Sunday, March 18, 2012

Digging Into NetworkX and D3


For Boston's Predictive Analytics Meetup in February, I gave a short talk on using the python library NetworkX to analyze social network link data, illustrated with some simple D3.js visuals of the results. I've since spruced up the slides to stand on their own a bit better, extended a few of the examples, and moved it all online.

Here's a link to the zip file of the ppt, heavily commented code samples, and the network edgelist I used (from Moritz Stefaner's and my previous look at Twitter Infovis folks in mid-2011). Or you can browse the slides below (the links should work fine).


A few comments, if you made it through the deck... The network stats are doubtless out of data, since I know there has been some movement in who-follows-whom among the Infovis crowd on Twitter. The overall workflow proposal is this:

  1. Read in your edgelist into NetworkX (or a json file if you already have one)
  2. Convert to a NetworkX graph object
  3. Calculate stats and save them as attributes on the graph nodes (my code shows you how/does it for you)
  4. Optionally here: Filter the network by some important attribute.
  5. Write out JSON of the network to use elsewhere (e.g., D3)
  6. Visualize (in D3) and explore what you got
  7. Optionally here: Filter the network further in the interactive visualization.
  8. Go back to (1) and add more stats. Or filter some more.

In my previous post using Gephi to analyse the infovis network, I labelled one subcommunity "The Processing" crowd, another one "The Researchers" and another one "The Authorities." In my current analysis, where I find 6 subcommunities (or "partitions"), you can see them as roughly the green partition (Processing folks and infovis artists), the orange partition (the research/analytics group), and the blue partition (with high-degree authorities like infosthetics and flowingdata).

The different demos make different things clear about this data, as you might expect!

  • The adjacency matrix of the top 88 chosen by eigenvector centrality reveals that the orange partition, or the Researchers, have more members with high eigenvector centrality than the other subgroups. This is quite clear when you sort by Partition. Other partitions are barely represented here. (NB: It was only 88 because it was all that fit easily; for the other demos, I use a subset of 100 out of the full 1644 nodes.)

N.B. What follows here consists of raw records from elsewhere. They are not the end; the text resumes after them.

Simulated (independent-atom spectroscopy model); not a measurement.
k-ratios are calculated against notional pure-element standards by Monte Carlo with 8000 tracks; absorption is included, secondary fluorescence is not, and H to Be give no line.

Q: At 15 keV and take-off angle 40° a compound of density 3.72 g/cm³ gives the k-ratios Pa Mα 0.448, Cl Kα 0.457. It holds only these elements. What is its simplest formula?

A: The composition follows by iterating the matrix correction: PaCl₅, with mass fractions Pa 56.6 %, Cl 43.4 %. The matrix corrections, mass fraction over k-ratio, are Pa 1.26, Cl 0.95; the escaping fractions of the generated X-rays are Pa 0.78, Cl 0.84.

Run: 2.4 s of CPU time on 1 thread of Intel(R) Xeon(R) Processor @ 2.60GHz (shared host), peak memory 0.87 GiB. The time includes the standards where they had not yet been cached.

  • The chord diagram, which allows you to toggle between the 100 person top eigenvector scoring subset vs. all 1644, shows a striking difference between the subset of 100 and the full set. It's even more obvious here how the orange partition (the "Researchers") overwhelms the top eigenvector subset, and how little of the large green group are represented in this subset. We can certainly speculate why this is...


  • The force network of nodes allows you to see some individual following patterns, at least among the "most important" top nodes. In this example, I filter the graph inside the javascript code, instead of in the NetworkX code. The graph shows a union of the top nodes selected for eigenvector centrality, betweenness, and degree. Some of them near the edges don't follow anyone in the "top" network sample, but they made this cut by being high in one or more measures of degree, eigenvector centrality, or betweenness. You can resize by each variable, or click on one to see the individual's values.

Once you get started making these visuals, you want to tinker forever... I hope the code samples and comments help you get started, if you want to try to do something in this line! Once again, talk slides plus source are in this zip file. Be sure to note my warnings and gotchas if you tinker yourself.

For a recent and different analysis of talk among the Twitter Infovis crowd, visit @JeffClark's posts here and here and here. (He's an orange, top N member in my graphs.) He identifies "red" and "blue" groups based on their interactions and words used. His two primary groups seem to correspond to the processing/artists (green) and researchers/analytics (orange) distinctions I found in this older data.